WAHOO – The Saunders County Board of Supervisors has ratified a declaration of emergency regarding the Mead ethanol plant and the risk of damage its contaminants could cause the general public.
During the regular meeting on Tuesday, the county board approved the declaration, which states that a local emergency is happening in the county as a result of AltEn’s use of treated seed corn in developing ethanol and the plant’s disposal of chemical-ridden distiller’s grain and discharge of wastewater being stored on site.
“I cannot tell you that every family in our community has clean water to drink and every farmer’s field is not contaminated,” County Attorney Joe Dobesh said.
District 2 Supervisor Doris Karloff made a motion to add an emergency item to the agenda during the meeting. Dobesh addressed the county board and announced that Nebraska Department of Environment and Energy (NDEE) declined the county’s invitation to speak at a special meeting on March 1 to inform the public of the department's findings.
“I am extremely disappointed by that,” Dobesh said.
The county board had announced the public event during its Feb. 16 meeting and approved a motion requesting that NDEE release all current information and testing results related to AltEn facilities to the general public. The supervisors also asked the state agency to use the March 1 meeting as an opportunity to further update the public on the situation.
District 23 Sen. Bruce Bostelman, who has introduced a legislative bill that would prohibit the use of treated seed corn to make ethanol, was also invited to this special meeting.
On Feb. 17, Bostelman’s LB507 was advanced from the Natural Resources Committee. Since the bill has an emergency clause, the law would go into effect immediately after it receives 30 votes from lawmakers and Gov. Pete Ricketts’ signature.
While Bostelman indicated he would attend the March 1 meeting, the nationally-recognized experts also planning to attend told county officials they feel uncomfortable presenting without NDEE in attendance, Dobesh said. Because of this, Dobesh made a recommendation to the county board that they suspend the meeting until NDEE agrees to meet publicly about the topic.
“NDEE has really dropped the ball,” District 1 Supervisor Dave Lutton said. “It has been way too long that they have been investigating and not doing anything. They have set timelines, they have set everything and done nothing and now they won’t come and speak to the public.”

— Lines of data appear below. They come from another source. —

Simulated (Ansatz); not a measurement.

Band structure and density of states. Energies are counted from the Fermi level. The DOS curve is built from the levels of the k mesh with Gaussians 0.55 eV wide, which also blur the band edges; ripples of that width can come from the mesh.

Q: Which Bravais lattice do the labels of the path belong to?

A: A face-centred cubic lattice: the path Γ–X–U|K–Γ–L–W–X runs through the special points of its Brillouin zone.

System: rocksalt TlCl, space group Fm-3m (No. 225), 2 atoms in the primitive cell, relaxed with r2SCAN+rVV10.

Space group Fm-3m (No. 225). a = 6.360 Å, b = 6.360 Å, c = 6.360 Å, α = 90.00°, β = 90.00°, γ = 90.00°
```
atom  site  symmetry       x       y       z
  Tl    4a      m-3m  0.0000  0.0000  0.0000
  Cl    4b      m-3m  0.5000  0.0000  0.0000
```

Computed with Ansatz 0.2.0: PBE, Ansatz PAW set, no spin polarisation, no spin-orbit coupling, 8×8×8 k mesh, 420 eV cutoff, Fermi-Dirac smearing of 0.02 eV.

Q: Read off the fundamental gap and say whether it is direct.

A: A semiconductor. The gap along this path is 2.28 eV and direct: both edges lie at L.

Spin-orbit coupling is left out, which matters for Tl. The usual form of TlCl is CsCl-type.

NDEE issued emergency orders for AltEn to cease operation on Feb. 4 and Feb. 20. AltEn has been storing byproduct of the ethanol production on its property because the company lost its soil conditioner permit in 2019. NDEE has confirmed that the byproduct has chemicals like pesticides and fungicides.
A frozen pipe connected to a digester tank also burst in the early hours of Feb. 12 releasing manure and other materials onto surrounding properties, traveling about four miles through culverts from the source. The tank held 4 million gallons. NDEE has been on site monitoring the situation along with the Environmental Protection Agency Region 7 Emergency Response Team.
Saunders County Emergency Manager Terry Miller reported on the situation to the county board on Feb. 16. Miller said some of the waste that was released was mostly manure, despite there being no official release on the waste’s contents from NDEE.
“It’s just a stroke of bad luck for them with everything else going on,” Miller said.
After the meeting on Tuesday, Dobesh said the county board hopes to reschedule the meeting as soon as NDEE agrees to meet and share information in a public format.
The March 2 supervisors’ meeting, which was previously cancelled because of the public meeting, will not take place.